By Colenso Holder, Delegate of the Executive Council
I am sitting in my hotel room in Johannesburg. There is a constant hum of cars. I just got out of the shower so the sound of water dripping is also filling the room. Today was the first day of parliamentary sessions at the ALAMAU conference. Countries from all over the continent are here. From Uganda, Nigeria and South Africa and more.
At the beginning of the ALAMAU conference we were briefed by the chairperson that the main goal of this conference is to have impact. I am proud to say that the Maru-a-Pula delegation has achieved just that.
After supper a fellow Maru-a-Pula student from Botswana told me about his committee and how homophobic arguments had ensued during their conversations. I told this delegate that if I were to be in that council I would leave because of the delegates’ ignorance and also because their comments would hit too close to home since I am a gay male.
After dinner, this same student told me that some representatives who are against gay rights had gathered in one of the conference rooms. He then asked the rest of the Maru-a-Pula delegation if they were up for joining him for a debate on LGBT rights. Our entire team was very enthusiastic about this, arriving at the debate venue to find the said delegates still having their dinner.
At first the debate was very informal since it was not actually part of the conference, but occurred spontaneously. We were privileged to have Mr. Jantsankhorol Damdinsuren, advisor for the Maru-a-Pula School delegation, as chairperson for the debate, even going on to label it as a ‘bonus session’. A moderated caucus of 5 minutes and 30 seconds was voted for.
During the few speeches given, there were passionate expressions of opinions on the topic: homosexuality goes against Christianity, homophobia also goes against Christianity, homosexuality is seen as unnatural by some African citizens. Homosexuality is natural since there are more than 2000 species that are known for sometimes having same sex partners, and lastly, the fact that being homosexual is not a choice but one is born that way. These arguments were not presented in a serious manner since this was not part of the actual conference.
After the first motion was exhausted, there was a motion to extend it by six minutes with a speaking time of one minute. I was the first to speak. I did not know what I was going to say to the people that were sitting in front of me. All I saw was ignorance. So I started talking about myself and the experiences that I have encountered as a gay male.
During the previous caucus I was totally unemotional but as soon as I started talking about myself I started to shake and emotions started to take over. I addressed my fellow delegates from Uganda telling them about how I would have committed suicide if I did not not have an accepting family. I also spoke on the fact that it is people like them who cause innocent people like myself to commit suicide. When I was up there I started to cry, not out of the fact that I was offended but because of their lack of understanding and all the pain that they could potentially cause because of their lack of tolerance.

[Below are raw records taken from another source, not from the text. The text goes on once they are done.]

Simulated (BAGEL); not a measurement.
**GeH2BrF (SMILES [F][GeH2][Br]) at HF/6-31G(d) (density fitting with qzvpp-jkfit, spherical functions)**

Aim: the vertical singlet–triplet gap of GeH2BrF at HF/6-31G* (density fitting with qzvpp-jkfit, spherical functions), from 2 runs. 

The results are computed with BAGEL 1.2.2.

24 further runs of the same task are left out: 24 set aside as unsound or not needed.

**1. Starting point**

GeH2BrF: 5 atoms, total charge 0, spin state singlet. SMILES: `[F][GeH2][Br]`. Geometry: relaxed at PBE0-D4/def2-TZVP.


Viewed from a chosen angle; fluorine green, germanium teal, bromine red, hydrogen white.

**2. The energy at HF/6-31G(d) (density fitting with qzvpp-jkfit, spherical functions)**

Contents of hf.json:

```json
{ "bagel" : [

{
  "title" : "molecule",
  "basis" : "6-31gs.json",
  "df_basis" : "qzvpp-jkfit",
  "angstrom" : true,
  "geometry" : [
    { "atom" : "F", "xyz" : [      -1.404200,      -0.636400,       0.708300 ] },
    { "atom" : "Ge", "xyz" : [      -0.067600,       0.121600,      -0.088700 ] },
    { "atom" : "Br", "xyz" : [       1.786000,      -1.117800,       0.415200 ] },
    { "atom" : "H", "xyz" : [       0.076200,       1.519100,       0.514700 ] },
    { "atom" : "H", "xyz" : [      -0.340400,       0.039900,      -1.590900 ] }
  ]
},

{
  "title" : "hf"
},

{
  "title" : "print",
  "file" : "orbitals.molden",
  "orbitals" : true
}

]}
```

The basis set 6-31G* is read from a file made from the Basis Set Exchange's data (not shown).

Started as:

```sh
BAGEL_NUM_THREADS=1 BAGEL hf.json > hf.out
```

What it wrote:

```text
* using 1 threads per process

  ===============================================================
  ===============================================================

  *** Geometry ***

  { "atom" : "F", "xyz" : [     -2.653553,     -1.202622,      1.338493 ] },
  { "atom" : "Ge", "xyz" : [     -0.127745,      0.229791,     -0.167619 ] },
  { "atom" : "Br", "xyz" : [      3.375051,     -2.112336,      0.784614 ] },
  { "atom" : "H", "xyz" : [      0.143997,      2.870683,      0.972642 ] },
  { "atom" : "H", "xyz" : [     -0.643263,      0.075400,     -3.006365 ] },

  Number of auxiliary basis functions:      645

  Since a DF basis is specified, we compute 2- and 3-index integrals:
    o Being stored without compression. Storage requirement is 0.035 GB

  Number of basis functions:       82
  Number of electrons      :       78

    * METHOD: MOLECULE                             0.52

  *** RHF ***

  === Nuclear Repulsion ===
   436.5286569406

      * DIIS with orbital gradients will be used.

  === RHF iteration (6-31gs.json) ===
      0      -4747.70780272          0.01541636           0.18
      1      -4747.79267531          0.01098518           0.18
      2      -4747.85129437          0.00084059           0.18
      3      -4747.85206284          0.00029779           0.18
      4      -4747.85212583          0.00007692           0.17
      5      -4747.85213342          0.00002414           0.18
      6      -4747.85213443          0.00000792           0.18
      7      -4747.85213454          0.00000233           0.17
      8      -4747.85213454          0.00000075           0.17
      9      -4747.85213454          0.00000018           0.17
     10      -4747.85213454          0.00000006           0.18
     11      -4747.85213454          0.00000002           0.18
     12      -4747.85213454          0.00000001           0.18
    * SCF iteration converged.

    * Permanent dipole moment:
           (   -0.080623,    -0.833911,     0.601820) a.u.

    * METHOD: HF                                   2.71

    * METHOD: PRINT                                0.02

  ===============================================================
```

After I gave my speech, there was an obvious shift in the atmosphere as the hostile tone which had overcome the room just a few moments before transformed to a more welcoming one. The delegate of Uganda went on to apologize to me on realization that I had taken offense. She then started to cry as well. When she approached the delegates again I could see that there was a major change in her attitude towards the seriousness of the discrimination at hand. My fellow delegates from Uganda and another country then stated that they also believe that people should be seen as equals.
Some of the statements that followed included the fact that it is us, the youth’s responsibility to create a world that accepts all and leaves no minority group behind. Some of these points were supported by the fact that black people were called animals in some European schools and this was not the truth. Therefore vibrant young people should be open-minded towards any situation regardless of our upbringing and our parents’ beliefs. We should have the ability to create our own rational judgment towards situations, given any circumstance.